MetLife Foundation has committed an additional $5m (£3.6m) over three years to promote Black educational and career opportunities, Black business ownership, and racial justice initiatives, supplementing $10m (£7.2m) in existing annual contributions to support diverse communities and racial equity. MetLife also launched Excelerate, a talent stewardship program to accelerate mid-level Black and Latino employees into officer-level roles at the company.

MetLife has committed to reducing location-based greenhouse gas emissions by an additional 30 per cent from 2019 to 2030. MetLife says its operations have been carbon neutral since 2016 and its green investments now exceed $28.7bn (£21bn)

MetLife launched a Sustainable Financing Framework to further align its investment and business priorities, and issued a $750 million green funding agreement, securing the U.S. insurance industry’s first green funding agreement-backed note.
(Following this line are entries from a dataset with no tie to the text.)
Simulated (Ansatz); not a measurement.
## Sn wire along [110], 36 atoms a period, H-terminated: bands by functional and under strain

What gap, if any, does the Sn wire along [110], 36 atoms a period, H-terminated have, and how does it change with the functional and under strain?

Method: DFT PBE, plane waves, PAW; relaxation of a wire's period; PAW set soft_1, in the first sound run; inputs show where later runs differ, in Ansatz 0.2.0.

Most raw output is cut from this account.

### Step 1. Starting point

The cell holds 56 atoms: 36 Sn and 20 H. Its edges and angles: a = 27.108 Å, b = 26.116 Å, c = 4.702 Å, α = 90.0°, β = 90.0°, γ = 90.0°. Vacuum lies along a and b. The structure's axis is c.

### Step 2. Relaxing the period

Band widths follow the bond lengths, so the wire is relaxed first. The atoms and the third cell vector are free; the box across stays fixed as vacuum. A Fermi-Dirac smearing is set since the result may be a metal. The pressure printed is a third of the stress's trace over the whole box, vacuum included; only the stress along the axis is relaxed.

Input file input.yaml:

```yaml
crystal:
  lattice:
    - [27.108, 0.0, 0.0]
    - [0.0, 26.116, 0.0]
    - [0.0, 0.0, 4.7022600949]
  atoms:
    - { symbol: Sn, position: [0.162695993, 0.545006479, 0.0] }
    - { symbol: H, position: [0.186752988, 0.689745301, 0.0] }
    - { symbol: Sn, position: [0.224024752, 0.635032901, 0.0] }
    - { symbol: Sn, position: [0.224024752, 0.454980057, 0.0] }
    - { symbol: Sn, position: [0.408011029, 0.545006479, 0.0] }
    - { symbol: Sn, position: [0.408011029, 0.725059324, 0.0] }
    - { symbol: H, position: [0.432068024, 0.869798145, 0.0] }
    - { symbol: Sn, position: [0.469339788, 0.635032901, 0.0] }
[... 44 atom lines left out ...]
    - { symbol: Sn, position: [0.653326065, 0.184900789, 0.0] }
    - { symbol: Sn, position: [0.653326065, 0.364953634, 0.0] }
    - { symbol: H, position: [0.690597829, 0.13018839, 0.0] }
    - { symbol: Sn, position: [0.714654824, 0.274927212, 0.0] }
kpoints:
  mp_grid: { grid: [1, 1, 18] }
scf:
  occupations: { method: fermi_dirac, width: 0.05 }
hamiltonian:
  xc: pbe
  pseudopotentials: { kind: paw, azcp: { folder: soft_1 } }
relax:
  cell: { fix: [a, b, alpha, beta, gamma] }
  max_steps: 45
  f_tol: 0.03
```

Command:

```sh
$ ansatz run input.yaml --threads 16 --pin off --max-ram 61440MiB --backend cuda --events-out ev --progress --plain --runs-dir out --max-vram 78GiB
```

LGIM divested from MetLife because it is not disclosing Scope 3 emissions associated with its investments, although it has made some restrictions on thermal coal.

TCFD requirements are new duties on listed companies with more than 500 staff or non-listed companies with turnover over £500m to disclose climate-related financial information on governance, strategy, risk management and metrics & targets.

Commercial companies with a UK premium listing are already required by new FCA rules to publish a compliance statement in their annual financial report, stating whether they have made disclosures consistent with the recommendations of the TCFD or provide an explanation if they have not done so. The first annual financial reports subject to this rule will be published in spring 2022.

MetLife president and CEO Michel Khalaf says: “As a global insurer and purpose-driven company, we strive to create a more confident and sustainable future for all of our stakeholders,” said. “Building on our 153-year legacy of creating financial security, we are strengthening our commitments to the environment and climate, equity and inclusivity, health and wellbeing, and economic growth for disadvantaged communities.”